The October Change

By Sam Gascon | PUBLISHED October 18th 2021

The October Lull: Fact or fiction?

October is truly one spectacular month. The morning air becomes crisp, the kids are back in school, and forests around the country become painted with vibrant reds, oranges and yellows. October’s not only a beautiful time of year, but it also seems to be a universal time of movement and change. Leaves fall from their trees, crops are pulled from the ground, migrating birds fly south— everything seems to ‘get going’. Well… everything except for hunting.

If you’re a hunter, you’ve probably heard of the dreaded October Lull. If you’re not familiar with the term, the so-called “lull” refers to a time each year — specifically mid-October — in which much to an Okayest Hunter’s chagrin, bucks suddenly disappear from the radar. If you ask any hunter if this dip in activity is real,  they’ll tell you it is. However, if you were to ask researchers from the University of Georgia, they’d tell you otherwise.

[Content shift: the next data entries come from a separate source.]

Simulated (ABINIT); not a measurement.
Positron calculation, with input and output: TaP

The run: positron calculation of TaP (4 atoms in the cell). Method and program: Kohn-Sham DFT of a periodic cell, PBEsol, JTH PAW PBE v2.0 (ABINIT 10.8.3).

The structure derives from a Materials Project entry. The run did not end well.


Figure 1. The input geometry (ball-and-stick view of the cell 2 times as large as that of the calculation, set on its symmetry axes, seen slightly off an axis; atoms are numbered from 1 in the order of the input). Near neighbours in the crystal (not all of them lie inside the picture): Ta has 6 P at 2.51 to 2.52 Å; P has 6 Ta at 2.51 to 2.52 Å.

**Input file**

Students at the University of Georgia placed GPS-tracking collars on a random selection of wild bucks, and charted their movement throughout the summer and fall. By calculating the distance the deer were traveling every 30 minutes and comparing it to the other times of the year, they found that deer movement actually increases during the October Lull.

So if deer are moving more during this time, why do hunters everywhere find themselves staring at empty fields? To find the answer we can look to the beginning of this article— things are changing!

Deer patterns are not exempt from the list of things that change and move throughout the fall. For example, let’s say a buck had been feeding in a corn field all summer. When that corn is harvested, the buck has to find its food somewhere else. It doesn’t disappear, migrate or die, it adapts to the world changing around it. 

So when you’re planning on setting out during this ‘lull’, remember to shake it up— everything else is!